Fuzz Introspector: enabling rapid fuzz introspection tool development

14th Febuary, 2025

David Korczynski,

Security Research & Security Engineering

In this blog post we discuss fuzzing introspection by way of a Python library to enable quick prototyping and tooling development to support the fuzzing workflow. The work we will discuss in this blog are contributions made by the Ada Logics team to the OpenSSF Fuzz Introspector project.

In the blog post we will present two tools that are each a few lines of Python code but perform powerful analyses highlighting interesting targets to fuzz in an arbitrary C code base.

Fuzzing introspection and compiler-based analysis

Fuzzing is a central technique in software security as a way of finding security and reliability issues. It's a key component of vulnerability finding, and in particular in memory unsafe languages, and is a proven technique that has been widely used for more than a decade. However, many parts of the fuzzing workflow are still time intensive and inherently manual.

Fuzz Introspector automates parts of the fuzzing workflow and has been developed in the open source for a few years. Fuzz Introspector analyses the large-scale fuzzing efforts of OSS-Fuzz and makes the results available at https://introspector.oss-fuzz.com/. In short, Fuzz Introspectors goals are to assist in selecting good target functions to fuzz within a code base, extract insights based on combining code coverage analysis and static analysis, highlight limitations of existing fuzzing set ups, and more recently also to provide output that can be used by further research and analysis tooling in the fuzzing domain. The improvements in Fuzz Introspector we will show in this blog are tailored to make Fuzz Introspector an easy-to-use library to build custom program analysis tooling for analysing fuzzing set ups.

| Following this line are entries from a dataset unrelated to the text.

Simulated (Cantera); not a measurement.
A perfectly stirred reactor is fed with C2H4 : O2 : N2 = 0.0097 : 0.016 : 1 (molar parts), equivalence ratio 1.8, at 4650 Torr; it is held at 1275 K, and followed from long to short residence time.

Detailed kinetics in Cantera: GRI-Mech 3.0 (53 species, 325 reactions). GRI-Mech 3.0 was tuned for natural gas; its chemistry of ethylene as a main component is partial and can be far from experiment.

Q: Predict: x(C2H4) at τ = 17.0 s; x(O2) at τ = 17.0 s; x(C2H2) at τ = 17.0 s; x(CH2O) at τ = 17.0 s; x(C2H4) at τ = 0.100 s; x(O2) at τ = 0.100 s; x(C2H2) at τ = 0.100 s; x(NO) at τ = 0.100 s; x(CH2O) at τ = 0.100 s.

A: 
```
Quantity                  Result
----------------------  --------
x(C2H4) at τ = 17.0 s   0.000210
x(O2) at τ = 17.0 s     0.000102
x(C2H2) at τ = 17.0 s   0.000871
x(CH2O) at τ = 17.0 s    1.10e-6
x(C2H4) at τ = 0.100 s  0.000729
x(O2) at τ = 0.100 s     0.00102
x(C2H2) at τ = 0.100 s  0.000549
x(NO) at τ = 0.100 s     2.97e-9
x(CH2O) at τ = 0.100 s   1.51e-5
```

Originally, Fuzz Introspector relied on static analysis by way of compiler extensions (LLVM/LTO) to extract data about the source code under analysis. In order to extract data in this way, Fuzz Introspector needs to be able to build the target code under analysis. This comes with some limitations, e.g. it’s not always trivial to know how to build an arbitrary codebase and it’s not always easy to integrate LTO into the build process even if you know how to build the target project. The consequence is that in order to run fuzz introspector analysis on a project, there is always an initial burden of building the software, which can be time-consuming for some projects. Furthermore, some builds are not compatible with LTO at all, which makes the process even more complicated and potentially incompatible.

Moving beyond compiler-based analysis: broadening use-cases

Fuzz Introspector has recently begun to support a new strategy for collecting program analysis data by a pure static method, meaning no need for a build system or similar is required. Fuzz Introspector does this by way of tree-sitter which is a parser generator tool as well as parsing library. As such, Fuzz Introspector has implemented analysis on top of tree-sitter's parsing to e.g. support control-flow analysis, type analysis and more.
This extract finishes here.